Having set out my stall with regard to conventional data cleansing and matching products (a report card that would read "tries hard, could do better") I now want to turn my attention to data profiling. These sorts of tools do two things. First, they analyse the data for errors and, second they analyse the data to discover the relationships that exist between different data elements.
In so far as the analysis of data for errors (null fields, default fields, data not matching the defined datatype and so on) is concerned, most products do a pretty good job and, from a functional point of view (that is, not including considerations such as ease of use) are much of a muchness. On the other hand, where I think they may be a significant difference between products is in their ability to discover relationships. However, I will not comment on this now as I am conducting research into this issue and plan to publish a detailed report in the New Year.
Where I will comment is on the importance of understanding relationships not just between data elements but also between data and applications and even between data and the business.
Understanding data relationships is arguably the most important factor whenever you are moving and transforming data, especially in data migration and data archiving environments but also for moving data into a warehouse and similar applications. The reason for this is easy to see if you consider the effects of a broken relationship: orphaned customers with no orders aren't going to make your application software work well. It would be nice if you could see these relationships (which effectively comprise business entities) represented graphically.
Unfortunately, discovering relationships is not just about profiling your database. There may be relationships that exist across data sources (and types of data source) that you need to understand; and then there is the application factor. While it may not be theoretically correct from a purist data management perspective the fact is that many data relationships are defined within applications so, in one way or another, you really need to discover these.
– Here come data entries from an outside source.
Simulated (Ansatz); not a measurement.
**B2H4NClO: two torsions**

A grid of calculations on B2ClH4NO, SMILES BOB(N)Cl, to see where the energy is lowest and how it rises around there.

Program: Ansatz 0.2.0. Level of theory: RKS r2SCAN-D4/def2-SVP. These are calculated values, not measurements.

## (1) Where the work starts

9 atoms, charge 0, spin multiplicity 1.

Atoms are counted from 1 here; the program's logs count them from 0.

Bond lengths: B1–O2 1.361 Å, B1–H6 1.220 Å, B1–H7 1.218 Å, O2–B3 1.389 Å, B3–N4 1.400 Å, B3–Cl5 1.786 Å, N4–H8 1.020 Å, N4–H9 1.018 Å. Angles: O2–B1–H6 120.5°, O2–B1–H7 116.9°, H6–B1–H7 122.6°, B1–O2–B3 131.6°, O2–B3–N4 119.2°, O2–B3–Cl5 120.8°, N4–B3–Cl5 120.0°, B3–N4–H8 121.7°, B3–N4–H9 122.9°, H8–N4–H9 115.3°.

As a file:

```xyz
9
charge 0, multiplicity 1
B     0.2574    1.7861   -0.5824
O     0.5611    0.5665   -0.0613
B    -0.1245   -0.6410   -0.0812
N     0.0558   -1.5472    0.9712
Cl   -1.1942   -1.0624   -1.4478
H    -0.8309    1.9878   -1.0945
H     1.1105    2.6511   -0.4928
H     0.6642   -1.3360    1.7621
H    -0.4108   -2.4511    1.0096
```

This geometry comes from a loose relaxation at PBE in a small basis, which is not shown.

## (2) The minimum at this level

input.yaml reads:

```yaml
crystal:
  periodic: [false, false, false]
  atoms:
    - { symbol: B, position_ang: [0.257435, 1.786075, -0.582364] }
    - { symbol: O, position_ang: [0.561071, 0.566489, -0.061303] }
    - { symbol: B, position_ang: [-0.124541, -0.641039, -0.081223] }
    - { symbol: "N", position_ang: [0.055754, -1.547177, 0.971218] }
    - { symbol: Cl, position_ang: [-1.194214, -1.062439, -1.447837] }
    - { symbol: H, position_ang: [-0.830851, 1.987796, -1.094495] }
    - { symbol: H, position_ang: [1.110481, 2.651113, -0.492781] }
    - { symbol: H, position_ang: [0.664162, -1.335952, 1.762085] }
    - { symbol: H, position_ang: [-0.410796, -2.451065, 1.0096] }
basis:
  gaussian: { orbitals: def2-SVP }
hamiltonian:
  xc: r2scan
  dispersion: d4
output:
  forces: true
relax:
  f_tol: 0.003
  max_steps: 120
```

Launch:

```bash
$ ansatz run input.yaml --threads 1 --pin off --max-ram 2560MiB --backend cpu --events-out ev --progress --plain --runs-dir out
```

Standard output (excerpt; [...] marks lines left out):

Moreover, data-application relationships don't just have implications when you are moving data. For example, it is not hard to imagine a scenario where valid data for one application is invalid for another. A typical case might be where one application required a five digit numeric field and another application requires the same five numbers plus an additional two alphabetic characters. So, here's a question for data quality vendors: can your software tell the difference? It would also be nice to know how often different applications address the same data because then you would know how important the issue was.
Data relationships don't end with data and applications. It would be useful to understand, for example, who owns the data and who is a stakeholder. If you know what applications access data you may be able to infer the latter but does customer service history, for example, belong with CRM data or is it owned by the service department? You probably can't determine this automatically but you would certainly like to record it for data governance purposes.
And finally, relationships are not just important for IT but also for the business. As we have noted, a set of relationships effectively defines a business entity and these are the domain of data stewards and business analysts as much as they are of IT, so these should be capable of being presented in a business-friendly manner.
Now, I know of tools that do every one of things just outlined. Unfortunately, they are provided by disparate vendors with a variety of products, a number of which would not even be categorised as data profiling tools. During my current research I am hoping to hear that suppliers are expanding their capabilities into the areas just discussed but I expect I am destined to be disappointed, in which case a multi-tool approach may be required: I'll let you know.